Vermont disaster relief K-9 team nationally certified
BURLINGTON, Vt. (WCAX) - An urban search and rescue task force that trains in Vermont is now ready to serve all over the country.
They’re called Vermont Task Force 1 and inside that unit is an even smaller team. The K-9 unit is made up of four people and their highly trained dogs that are capable of doing tasks humans aren’t made for. The dogs have a very specific job to do. When a disaster strikes, whether it be a singular house fire with structural damage, or a parking garage hit by an earthquake, they are trained to seek.

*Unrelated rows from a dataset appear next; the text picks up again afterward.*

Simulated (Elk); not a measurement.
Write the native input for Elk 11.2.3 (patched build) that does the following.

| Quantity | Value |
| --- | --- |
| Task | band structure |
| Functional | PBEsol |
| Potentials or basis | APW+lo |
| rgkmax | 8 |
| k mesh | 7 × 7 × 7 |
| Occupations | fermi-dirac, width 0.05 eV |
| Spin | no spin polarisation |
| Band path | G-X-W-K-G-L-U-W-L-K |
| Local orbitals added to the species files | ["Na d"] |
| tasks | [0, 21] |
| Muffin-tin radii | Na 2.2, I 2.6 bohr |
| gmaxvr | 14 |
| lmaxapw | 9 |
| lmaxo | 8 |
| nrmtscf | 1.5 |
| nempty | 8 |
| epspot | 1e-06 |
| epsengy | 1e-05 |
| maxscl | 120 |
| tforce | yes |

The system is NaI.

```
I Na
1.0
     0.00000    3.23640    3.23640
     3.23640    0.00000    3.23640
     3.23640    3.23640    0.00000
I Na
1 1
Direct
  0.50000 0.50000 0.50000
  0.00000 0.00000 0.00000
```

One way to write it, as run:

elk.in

“People can be entrapped in houses that we can’t physically go into initially, that’s where these dogs really shine,” said Emily Fitzpatrick, the K-9 Coordinator for Task Force 1. She says they aren’t only benefiting Vermonters. Three of the K-9s are nationally certified as of this year to respond to disasters all over the country. “Having these dogs enables us as a team to be activated more and go out to different events.”
But the team is only four-years-old, so responses have been minimal. Although they never wish for disaster to hit, they will be ready when it does and the unit is called on. “We train once a week, as a team,” said Tyler Cootware, K-9 Sniper’s handler. The two are the newest members of the team.
Sniper is a product of the Penn Vet Program in Pennsylvania, where he was trained from 8-weeks-old for 8 hours a day, 5 days a week. It’s intense for the handler, too. “That two weeks was a lot, mostly for me,” said Cootware.
He had to learn everything from Sniper’s commands, to body language while working, to patience. But now that they work as a unit, he says the returns for the hard work are invaluable. “It can take humans 2-3 hours to clear a pile of rubble properly, but it takes these dogs just minutes,” said Cootware.
And although Task Force 1 says they are more likely to be called on nationally than here in Vermont, Cootware says small or large disasters are exactly what they train for. “Great knowing that we have a very valuable asset that we can deploy at any moment and that we are truly ready,” he said.
The in-state search certification is a combination of basic skills and a simple search problem. But Fitzpatrick says the national test requires travel and a much harder test than the in-state. “It’s just two very complex search problems. There are distractions, like human remains on the pile. You know, day-old cheeseburger, clothing, so they can proof the dogs to know, yup, the dog is alerting on live human scent and not just your sweatshirt that you left in the pile for two days,” said Fitzpatrick.
To be nationally certified, the dogs and handlers had to go to Maryland for the certification test and one of their dogs had to go to Kansas. Cootware says one of the most interesting parts of these dogs is that they want to work. They see the searching part as a big game and their goal to find the scent they are supposed to. But as much as they love working, he also says they do love to go home and just be a dog as well.